The King of the castles

Just how "mad" Ludwig II of Bavaria was is open to dispute; he was certainly abnormal in some respects, but those who declared…

Just how "mad" Ludwig II of Bavaria was is open to dispute; he was certainly abnormal in some respects, but those who declared him insane in his lifetime mostly had an interested - or self-interested - motive for doing so. His death in the Starnbergersee, near Munich, in 1886 is rivalled as a late 19th-century cause celebre only by the suicide of Archduke Rudolf at Mayerling a few years later.

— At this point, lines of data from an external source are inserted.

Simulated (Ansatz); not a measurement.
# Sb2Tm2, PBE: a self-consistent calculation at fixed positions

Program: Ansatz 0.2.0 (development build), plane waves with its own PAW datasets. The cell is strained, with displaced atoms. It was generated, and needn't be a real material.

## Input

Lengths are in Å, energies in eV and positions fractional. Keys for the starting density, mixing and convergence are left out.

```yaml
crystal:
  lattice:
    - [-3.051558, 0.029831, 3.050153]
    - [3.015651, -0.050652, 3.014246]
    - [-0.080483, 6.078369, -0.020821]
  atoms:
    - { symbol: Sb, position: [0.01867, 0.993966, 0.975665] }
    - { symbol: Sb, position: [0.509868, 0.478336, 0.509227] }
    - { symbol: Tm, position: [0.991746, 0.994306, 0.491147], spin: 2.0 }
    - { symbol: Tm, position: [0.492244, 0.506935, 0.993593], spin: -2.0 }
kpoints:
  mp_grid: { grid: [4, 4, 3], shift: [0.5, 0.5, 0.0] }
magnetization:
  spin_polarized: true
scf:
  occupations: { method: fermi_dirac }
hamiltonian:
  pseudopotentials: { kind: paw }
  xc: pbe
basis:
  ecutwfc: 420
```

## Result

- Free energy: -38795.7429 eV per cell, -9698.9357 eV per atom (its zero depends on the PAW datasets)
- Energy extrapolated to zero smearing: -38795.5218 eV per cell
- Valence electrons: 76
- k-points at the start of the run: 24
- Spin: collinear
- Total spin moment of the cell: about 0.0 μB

Apart from his tragic and watery death, Ludwig is remembered chiefly for two things: his building mania, and his passion for Wagner, which ended in disillusionment for both of them. He is, in fact, "Wagner's King" in the eyes of history, which is an injustice, since Ludwig would have been remarkable in his own right even if he had never met the composer, and the extraordinary buildings he left around his kingdom are monuments to a visionary, obsessive temperament with a high degree of visual imagination. Today, many thousands of people visit them yearly.

Ludwig was far more than a dilettante builder of "follies" at his subjects' expense. His family, the Wittelsbachs, already had a history of building on a grand scale and the Neo-classic centre of Munich - one of the finest in Europe - was the creation of his immediate ancestors. His grandfather, Ludwig I, who abdicated in 1848 mainly because of his infatuation with the adventuress Lola Montez, had been an ardent art collector and patron, so his grandson probably was far closer to him in temperament than he was to his colourless, conventional father, King Maximilian.

The rather early death of Maximilian brought Ludwig to the throne at the age of 18 - a willowy youth of six-feet-four, remarkably handsome and with a genuinely regal bearing, the sight of whom often stopped people in their tracks as he passed. Women clipped hairs from the horses he rode, and girls snatched at flowers he had unwittingly trampled underfoot while out walking. He was also exceptionally charming when he chose to be, with perfect manners, and was a superb horseman and dancer, as well as being a good linguist and exceptionally well read. In spite of his aesthetic outlook, he was also a rigid upholder of court etiquette.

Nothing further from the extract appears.